Davies says of Mick’s addition to the group;
“Alcyona can be wholly spontaneous so we can retain the freedom of group improvisation; she knows how to leave space within the harmony and has such great ears, so she just fit straight in.”
Despite this endorsement the album begins in saxophone trio mode with “Old Happyhansel”, featuring Davies on tenor sax. It’s a welcome reminder of the Satori sound that has graced the group’s previous three albums. The trio’s always melodic updating of the saxophone trio tradition has also been a source of delight and the easy, instinctive rapport between Davies, Whitford and Maddren has become even more impressive as it has developed over time. As we’ve learned this piece is named after Davies’ old family home and this is a musical landscape with which she, Whitford and Maddren have become familiar as they take elements of Sonny Rollins and even Thelonious Monk and make them very much their own. Davies’ fluent tenor sax soloing is complemented brilliantly by Whitford’s supple bass playing, he also features as a soloist, and Maddren’s loose limbed, consistently inventive drumming. Having seen the Satori trio perform live I have witnessed first hand the extraordinary musical chemistry between the members of the core trio.

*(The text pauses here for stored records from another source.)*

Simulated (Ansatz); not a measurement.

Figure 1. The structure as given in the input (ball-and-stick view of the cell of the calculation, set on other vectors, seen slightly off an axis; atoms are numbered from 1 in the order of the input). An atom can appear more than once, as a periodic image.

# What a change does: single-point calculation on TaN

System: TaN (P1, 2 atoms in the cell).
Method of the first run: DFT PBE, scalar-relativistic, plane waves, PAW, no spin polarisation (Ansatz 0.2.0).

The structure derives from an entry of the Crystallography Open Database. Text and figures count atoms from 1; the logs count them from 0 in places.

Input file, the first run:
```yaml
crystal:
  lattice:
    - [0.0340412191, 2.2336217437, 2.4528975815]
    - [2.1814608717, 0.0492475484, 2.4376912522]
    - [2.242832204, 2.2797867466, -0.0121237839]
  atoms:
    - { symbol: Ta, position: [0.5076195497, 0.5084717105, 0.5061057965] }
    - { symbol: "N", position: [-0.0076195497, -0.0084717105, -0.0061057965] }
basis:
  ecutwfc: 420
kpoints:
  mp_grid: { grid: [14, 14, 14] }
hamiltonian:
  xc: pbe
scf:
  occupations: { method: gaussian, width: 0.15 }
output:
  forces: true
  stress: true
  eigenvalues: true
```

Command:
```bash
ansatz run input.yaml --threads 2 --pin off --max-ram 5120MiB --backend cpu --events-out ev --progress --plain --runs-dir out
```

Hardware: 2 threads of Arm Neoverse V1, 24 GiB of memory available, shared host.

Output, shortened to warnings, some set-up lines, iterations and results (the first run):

Mick joins the group for the first time on “Saxa Vord”, a composition named for Shetland’s most northerly point. With Davies featuring on soprano this is a jaunty offering featuring darting folk inspired melody lines and a complex 12 / 8 rhythm, which the musicians skip around with great agility. Davies takes the first solo on soprano, her tone almost flute like. She’s followed by a thoughtful piano solo from Mick as the piece takes a darker turn, with the pianist deconstructing the tune, her percussive, Monk-ish playing evoking a response from Maddren as the drums as the pair enter into dialogue. Eventually the quartet coalesce once more around the main theme, but there are still further twists and turns prior to Maddren’s drum outro.
A pattern of alternating trio tunes with quartet numbers is established as the threesome deliver the next composition, the title of which, “Hiraeth”, takes us to Wales. It’s a Welsh word that describes a sense of longing for a missing home, or homesickness if you will. Davies returns to tenor on a performance that begins softly and wistfully with Maddren deploying brushes and Whitford providing a deep, rich undertow for Davies’ melodic sax mediations, the yearning nature of her tone reflecting the tune’s title. Whitford is again featured as a soloist, his playing both deeply sonorous and highly melodic. Davies’ playing becomes more impassioned in the tune’s closing stages, with Maddren transitioning to sticks.
Mick returns for “Holes of Scraada”, a busy, sometimes turbulent, often fast moving piece, perhaps intended to mirror the area of rugged Shetland coastline after which it is named. However it’s not all sound and fury, a more loosely structured free jazz style episode sees the members of the quartet involved in a conversation that begins quietly and reflectively but subsequently becomes more agitated and garrulous, eventually leading to the return of the effervescent opening theme.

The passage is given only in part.